When processes are still accessing afs (e.g., cwd is /afs/...) at the
time a shutdown is occurring things get messy.
The afs shutdown fails to umount /afs (EBUSY) and fails to unload the
module (EBUSY). Then several more umount attempts fail (still EBUSY),
the process gets killed and an oops results for any subsequent umount
/afs. (See attached.)
I've noticed this under Red Hat 7.1 with Red Hat's "stock" 2.4.[367]
kernels and OpenAFS 1.2.1. I have not tried other distributions or
kernels. I don't recall the "oops" behavior happening under these
circumstances with OpenAFS prior to 1.2.1.
Ordinarily the problem happens at shutdown time sufficiently late that
klogd isn't still running so there's nothing to run ksymoops on, so
I've reproduced the problem artificially.

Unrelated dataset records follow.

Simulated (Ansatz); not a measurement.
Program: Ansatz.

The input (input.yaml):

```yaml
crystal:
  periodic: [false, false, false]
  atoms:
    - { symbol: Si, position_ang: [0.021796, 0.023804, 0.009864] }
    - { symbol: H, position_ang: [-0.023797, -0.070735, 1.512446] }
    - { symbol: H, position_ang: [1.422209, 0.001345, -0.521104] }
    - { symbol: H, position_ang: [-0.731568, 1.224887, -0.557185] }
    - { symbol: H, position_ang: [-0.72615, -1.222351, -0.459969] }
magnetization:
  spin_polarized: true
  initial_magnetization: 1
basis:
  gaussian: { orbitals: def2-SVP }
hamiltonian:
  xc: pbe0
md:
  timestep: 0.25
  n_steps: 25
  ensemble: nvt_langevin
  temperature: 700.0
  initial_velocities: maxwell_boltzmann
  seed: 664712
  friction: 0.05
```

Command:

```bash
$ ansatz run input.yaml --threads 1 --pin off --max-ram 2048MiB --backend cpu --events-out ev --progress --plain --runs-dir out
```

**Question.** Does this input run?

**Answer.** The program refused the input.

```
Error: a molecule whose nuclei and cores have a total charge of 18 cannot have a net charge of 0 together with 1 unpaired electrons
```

(Make sure a process has cwd of /afs/...)
# /etc/init.d/afs stop
Stopping AFS services.....
inetd.afs: no process killed
umount: /afs: device is busy
libafs-2.4.7-2-i686: Device or resource busy
(kill the process whose cwd was /afs/...)
# umount /afs
(watch oops as it occurs)
When this happens at shutdown a power-cycle is required.
I wish I had the expertise to track this down further myself, but alas
I can't do that without guidance. The problem is about 90%
reproducible as shown above, and decreasing as I continue to exersize
the problem... I don't know why sometimes I don't get an oops.
When doing it by hand, make sure to umount /afs at the end and rmmod
libafs or the box will hang unmounting filesystems when you shutdown.
Rudy
ksymoops 2.4.0 on i686 2.4.7-2. Options used
-V (default)
-k /proc/ksyms (default)
-l /proc/modules (default)
-o /lib/modules/2.4.7-2/ (default)
-m /boot/System.map-2.4.7-2 (default)
Warning: You did not tell me where to find symbol information. I will
assume that the log matches the kernel and modules that are running
right now and I'll use the default options above for symbol resolution.
If the current kernel and/or modules do not match the log, you can get
more accurate output by telling me the kernel version and where to find
map, modules, ksyms etc. ksymoops -h explains the options.
Warning (compare_maps): ksyms_base symbol __VERSIONED_SYMBOL(ataraid_gendisk) not
found in System.map. Ignoring ksyms_base entry
Warning (compare_maps): ksyms_base symbol __VERSIONED_SYMBOL(ataraid_get_device) not
found in System.map. Ignoring ksyms_base entry
Warning (compare_maps): ksyms_base symbol __VERSIONED_SYMBOL(ataraid_register_disk)
not found in System.map. Ignoring ksyms_base entry
Warning (compare_maps): ksyms_base symbol __VERSIONED_SYMBOL(ataraid_release_device)
not found in System.map. Ignoring ksyms_base entry
Warning (compare_maps): mismatch on symbol partition_name , ksyms_base says c01b7600,
System.map says c0157550. Ignoring ksyms_base entry
Warning (compare_maps): mismatch on symbol usb_devfs_handle , usbcore says e106f5a0,
/lib/modules/2.4.7-2/kernel/drivers/usb/usbcore.o says e106f0c0. Ignoring
/lib/modules/2.4.7-2/kernel/drivers/usb/usbcore.o entry
Oct 8 10:22:38 gti kernel: 3c59x: Donald Becker and others.
www.scyld.com/network/vortex.html
Oct 8 10:41:51 gti kernel: 3c59x: Donald Becker and others.
www.scyld.com/network/vortex.html
Oct 8 15:19:40 gti kernel: ac97_codec: AC97 Audio codec, id: 0x8384:0x7609 (SigmaTel
STAC9721/23)
Oct 8 15:46:19 gti kernel: ac97_codec: AC97 Audio codec, id: 0x8384:0x7609 (SigmaTel
STAC9721/23)
Oct 8 17:55:05 gti kernel: 3c59x: Donald Becker and others.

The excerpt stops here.